On January 20, 2024, the U.S. Court of Federal Claims struck down a 2022 Executive Order which required construction contractors to collaborate with unions in order to be considered for large-scale federal construction projects. In invalidating the Executive Order, the court agreed with the challenging contractors that the mandate runs afoul of the 1984 Competition in Contracting Act’s (better known as “CICA”) requirement for the federal contract bidding process to promote “full and open competition.”
The Executive Order was issued by then-President Biden on February 4, 2022, and established a mandate that was finalized by the Federal Acquisition Regulatory Council in late 2023. The mandate required construction contractors who bid on federal construction contracts in excess of $35 million to enter into a project labor agreement (“PLA”) with a construction trades union or unions. A PLA is a type of binding, pre-hire collective bargaining agreement between an employer and a union which, among other things, contains common labor and dispute resolution terms.
When the mandate was issued, numerous industry groups vehemently opposed the measure. Among other things, the critics of the mandate were concerned about construction contractors being at a disadvantage in the bidding process if they declined to work with a union. In addition, critics emphasized that the Executive Order would significantly increase construction costs, and direct large-scale construction contracts to unionized firms and union labor, all at the expense of taxpayers and federal laws and regulations requiring fair and open competition.

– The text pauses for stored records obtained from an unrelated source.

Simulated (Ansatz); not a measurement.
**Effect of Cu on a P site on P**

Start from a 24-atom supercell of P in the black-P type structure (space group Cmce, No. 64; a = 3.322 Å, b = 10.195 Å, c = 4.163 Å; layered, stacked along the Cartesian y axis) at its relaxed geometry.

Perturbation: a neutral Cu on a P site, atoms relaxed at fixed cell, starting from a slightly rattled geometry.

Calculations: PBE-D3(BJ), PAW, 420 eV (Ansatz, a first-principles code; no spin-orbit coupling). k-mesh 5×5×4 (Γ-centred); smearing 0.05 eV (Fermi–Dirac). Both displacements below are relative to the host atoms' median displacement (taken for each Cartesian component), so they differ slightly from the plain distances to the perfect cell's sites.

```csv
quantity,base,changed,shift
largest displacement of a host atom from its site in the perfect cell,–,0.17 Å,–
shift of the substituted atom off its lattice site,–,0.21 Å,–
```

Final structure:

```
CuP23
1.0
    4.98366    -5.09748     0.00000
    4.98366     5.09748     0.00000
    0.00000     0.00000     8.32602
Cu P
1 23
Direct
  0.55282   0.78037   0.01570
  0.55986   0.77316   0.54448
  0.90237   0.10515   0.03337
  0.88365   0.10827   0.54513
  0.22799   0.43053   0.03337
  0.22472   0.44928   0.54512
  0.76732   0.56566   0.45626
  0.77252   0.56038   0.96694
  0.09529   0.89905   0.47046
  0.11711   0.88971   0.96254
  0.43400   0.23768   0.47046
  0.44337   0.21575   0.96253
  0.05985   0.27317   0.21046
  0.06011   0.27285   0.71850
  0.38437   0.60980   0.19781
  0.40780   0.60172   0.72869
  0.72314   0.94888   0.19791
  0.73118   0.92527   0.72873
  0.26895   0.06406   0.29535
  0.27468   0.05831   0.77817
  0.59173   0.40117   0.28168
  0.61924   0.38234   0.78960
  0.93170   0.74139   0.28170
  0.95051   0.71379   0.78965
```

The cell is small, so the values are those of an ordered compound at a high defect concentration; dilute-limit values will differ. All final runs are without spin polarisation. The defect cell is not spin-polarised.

The Court of Federal Claims agreed with the critics of the mandate. According to Judge Holte, “the agencies’ implementation of the mandate – ignoring the agencies’ own market research concluding project labor agreements would be anticompetitive – [and that] relying solely on executive order presidential policy is arbitrary and capricious.” He further noted that, “the mandate stifles competition and violates the statutory directive that agencies must promote ‘full and open competition’ in federal procurements unless a statutory justification is properly invoked.” In this particular case, according to Judge Holte, “the statutory justification that the federal government attempted to invoke – Section 3306 of the U.S. Code, which ‘authorizes agencies to specify their needs’ – was not strong enough. In other words, “the statute would need to be more direct and specific in order for the government to claim that it supports requiring contractors to enter a PLA.”